Philip Morsberger was born in Baltimore, Maryland in 1933.  His formal art education began at thirteen as a scholarship student at the Maryland Institute College of Art.  He earned a BFA from Carnegie Mellon in 1956 and a CFA with distinction in 1958 from Oxford University’s Ruskin School of Drawing and Fine Art where, just over a decade later, he was appointed Ruskin Master.  Morsberger chaired Oxford’s art school from 1971-1984, championing its transition from a certificate program to a full degree-granting department within Oxford University.  Over the course of his career, he held influential teaching positions on both sides of the Atlantic, inspiring generations of artists.  In the United States, Morsberger’s teaching appointments included Miami University, Rochester Institute of Technology, Harvard University, Dartmouth College, the University of California at Berkeley, and California College of Arts where he was the President’s Fellow in Painting and Drawing.  In 1996 he was appointed Morris Eminent Scholar in Art at Augusta University, a position he held until retiring as Emeritus Professor in 2001.  He and his wife, Mary Ann, remained in Augusta where Morsberger continued to make art “merely every day” until the last week of his life.  

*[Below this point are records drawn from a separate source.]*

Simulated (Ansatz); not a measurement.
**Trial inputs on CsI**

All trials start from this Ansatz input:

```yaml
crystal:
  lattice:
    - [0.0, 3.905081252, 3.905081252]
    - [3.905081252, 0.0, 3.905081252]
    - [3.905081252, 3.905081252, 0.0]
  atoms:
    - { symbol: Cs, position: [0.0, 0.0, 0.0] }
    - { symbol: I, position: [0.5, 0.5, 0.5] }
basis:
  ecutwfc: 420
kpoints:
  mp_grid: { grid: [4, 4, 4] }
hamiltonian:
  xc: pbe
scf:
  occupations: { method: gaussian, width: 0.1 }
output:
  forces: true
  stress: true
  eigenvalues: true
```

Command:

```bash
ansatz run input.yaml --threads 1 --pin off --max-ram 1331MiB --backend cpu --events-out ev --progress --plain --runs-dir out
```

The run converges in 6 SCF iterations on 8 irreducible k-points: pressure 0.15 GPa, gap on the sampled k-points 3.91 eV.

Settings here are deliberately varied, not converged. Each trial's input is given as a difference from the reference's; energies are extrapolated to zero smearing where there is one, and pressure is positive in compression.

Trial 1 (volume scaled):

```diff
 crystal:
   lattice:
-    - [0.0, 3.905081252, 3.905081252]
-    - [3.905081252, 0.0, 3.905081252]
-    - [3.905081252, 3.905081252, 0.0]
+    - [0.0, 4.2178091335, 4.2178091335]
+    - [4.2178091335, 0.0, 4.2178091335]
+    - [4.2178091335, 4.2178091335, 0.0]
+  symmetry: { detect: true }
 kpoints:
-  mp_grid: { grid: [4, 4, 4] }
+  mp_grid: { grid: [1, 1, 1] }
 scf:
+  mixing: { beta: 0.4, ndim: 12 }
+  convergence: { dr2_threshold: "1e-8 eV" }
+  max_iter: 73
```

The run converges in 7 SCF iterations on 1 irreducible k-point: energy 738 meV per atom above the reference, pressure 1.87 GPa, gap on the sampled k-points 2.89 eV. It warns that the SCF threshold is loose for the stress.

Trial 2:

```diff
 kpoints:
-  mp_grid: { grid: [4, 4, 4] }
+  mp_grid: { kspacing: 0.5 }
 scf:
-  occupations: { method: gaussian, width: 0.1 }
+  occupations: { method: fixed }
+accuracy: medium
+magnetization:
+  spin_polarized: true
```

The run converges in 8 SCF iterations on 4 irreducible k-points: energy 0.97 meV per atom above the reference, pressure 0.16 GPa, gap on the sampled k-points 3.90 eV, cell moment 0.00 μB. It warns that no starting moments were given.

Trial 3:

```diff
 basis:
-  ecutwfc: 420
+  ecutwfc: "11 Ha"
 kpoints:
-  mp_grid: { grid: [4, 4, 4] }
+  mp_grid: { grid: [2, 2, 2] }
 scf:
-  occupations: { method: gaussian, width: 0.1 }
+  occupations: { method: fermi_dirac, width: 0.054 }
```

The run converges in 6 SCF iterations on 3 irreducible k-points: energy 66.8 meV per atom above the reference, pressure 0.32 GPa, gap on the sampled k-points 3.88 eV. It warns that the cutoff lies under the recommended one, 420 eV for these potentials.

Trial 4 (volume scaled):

Morsberger’s work is included in the permanent collections of many museums, including Oxford’s Ashmolean Museum; the San Francisco Museum of Modern Art, the San Jose Museum of Art, The Butler Institute of American Art; the Rochester Memorial Art Gallery, Dartmouth’s Hood Museum, the Ogden Museum of Southern Art, and the Morris Museum of Art.  His work was exhibited widely in the United States and Europe.  Morsberger was the subject of the 2007 book, Philip Morsberger: A Passion for Painting by Christopher Lloyd, J. Richard Gruber’s Philip Morsberger: Paintings and Drawings from the Sixties (2000), and Marcia Tanner’s Philip Morsberger (1992).  He is included in Susan Landauer’s The Lighter Side of Bay Area Figuration (2000) and Jerry Siegel’s Facing South: Portraits of Southern Artists (2012).  At the time of his death, Morsberger was represented by the Harmon-Meek Gallery (Naples, Florida), Greg Thompson Gallery (Little Rock Arkansas), Valley House Gallery (Dallas, Texas), Hampton III Gallery (Taylors, South Carolina); Out of the Box Fine Arts (Augusta, GA), and IfArt Gallery (Columbia, South Carolina).

Philip Morsberger poses for a portrait on April 1, 2004, with his paintings titled Golgotha 1, 2 and 3 at his studio on Reynolds Street.